No corruption. No neglect. Daniel was as honest as politicians come, and those gathered at this secret meeting had to be thinking the same thing that had been going through the king's mind: Daniel was in a league of his own.
A sharp tapping on the podium momentarily silenced the murmuring of the satraps. "Don't abandon all hope," the speaker said as his face twisted into a sinister grin. "Our search uncovered one other item." Though ignored at first, this one characteristic offered a ray of hope in an otherwise gloomy report. "We will never find any basis for charges against this man Daniel unless it has something to do with the law of his God" (Daniel 6:5).
Could there be a connection between Daniel's faith and his actions? Was Daniel such a "straight arrow" because of the heavenly Archer he served? To this group of disgruntled advisors Daniel's one vulnerability was his unswerving devotion to his God. Daniel's was so honest and consistent in his actions that an attack against his religious beliefs would not force him to change his routine.

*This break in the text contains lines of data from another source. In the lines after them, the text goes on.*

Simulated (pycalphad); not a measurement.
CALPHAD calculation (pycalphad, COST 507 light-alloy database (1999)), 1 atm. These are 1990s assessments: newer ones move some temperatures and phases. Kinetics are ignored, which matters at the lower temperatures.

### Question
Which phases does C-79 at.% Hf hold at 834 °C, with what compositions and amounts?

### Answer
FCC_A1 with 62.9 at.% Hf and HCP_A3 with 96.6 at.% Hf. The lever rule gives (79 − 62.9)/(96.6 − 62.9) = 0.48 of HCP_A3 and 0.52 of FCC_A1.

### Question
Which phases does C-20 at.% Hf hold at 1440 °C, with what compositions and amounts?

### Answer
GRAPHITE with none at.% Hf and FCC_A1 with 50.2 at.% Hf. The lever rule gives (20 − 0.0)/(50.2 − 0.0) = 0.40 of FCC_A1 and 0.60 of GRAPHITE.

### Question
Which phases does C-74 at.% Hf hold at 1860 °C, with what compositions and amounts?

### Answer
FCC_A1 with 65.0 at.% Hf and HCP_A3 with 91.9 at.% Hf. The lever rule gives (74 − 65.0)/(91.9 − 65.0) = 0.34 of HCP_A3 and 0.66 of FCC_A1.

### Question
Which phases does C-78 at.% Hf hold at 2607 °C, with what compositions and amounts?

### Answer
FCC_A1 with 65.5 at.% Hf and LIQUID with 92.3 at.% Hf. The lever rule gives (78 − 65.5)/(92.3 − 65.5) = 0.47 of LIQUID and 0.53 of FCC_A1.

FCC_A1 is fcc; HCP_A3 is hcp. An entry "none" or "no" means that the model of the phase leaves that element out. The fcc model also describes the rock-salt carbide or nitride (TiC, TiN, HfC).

Their plot was ingenious. Flatter the king by suggesting that all prayers for thirty days be directed only to him. Obviously the law was impractical and unenforceable, but that didn't matter. These leaders designed the law to entrap just one individual, and it worked to perfection. Daniel, Mr. Honest-as-they-come, was not about to deny his God ... or hide his public commitment to his God. As soon as the king signed the law, the conspirators hurried to Daniel's house. Some gathered in the street along the west side of Daniel's house, others climbed to the roof of the building just across the street. They were all seeking a clear view into one particular window in Daniel's house—an upstairs window that opened toward the west, toward Jerusalem! For nearly seventy years Daniel had lived in Babylon, but he never forgot his hometown, or his faith. This was the place where he had prayed daily, and they were hoping he wouldn't stop now. As they expected, they found him praying in his open window "just as he had done before" (Daniel 6:10).
Anyone can display godly character when the going is easy. Few steal if they are satisfied with what they possess. Few lie when speaking the truth is to their advantage. Few cheat on exams when they know all the answers. But character is formed in the crucible of adversity.
The key to Daniel's success in surviving both the political investigation and the infamous lions' den that followed was his honesty. After his miraculous deliverance Daniel explained why he had been spared. "My God sent his angel, and he shut the mouths of the lions. They have not hurt me, because I was found innocent in his sight. Nor have I ever done any wrong before you, O king" (Daniel 6:22).
Where Has Honesty Gone?
Honesty is a character trait held in high regard throughout history. Millions of American schoolchildren grew up knowing the tale of George Washington confessing to his father, "I cannot tell a lie. I chopped down the cherry tree." Now, it is a bit disconcerting to find out the story is untrue! Mason Weems, an American Episcopal clergyman, who wrote a popular biography of George Washington entitled The Life and Memorable Actions of George Washington, invented the story. Somehow it seems ironic that a clergyman falsified a story about George Washington because he wanted to teach children about honesty.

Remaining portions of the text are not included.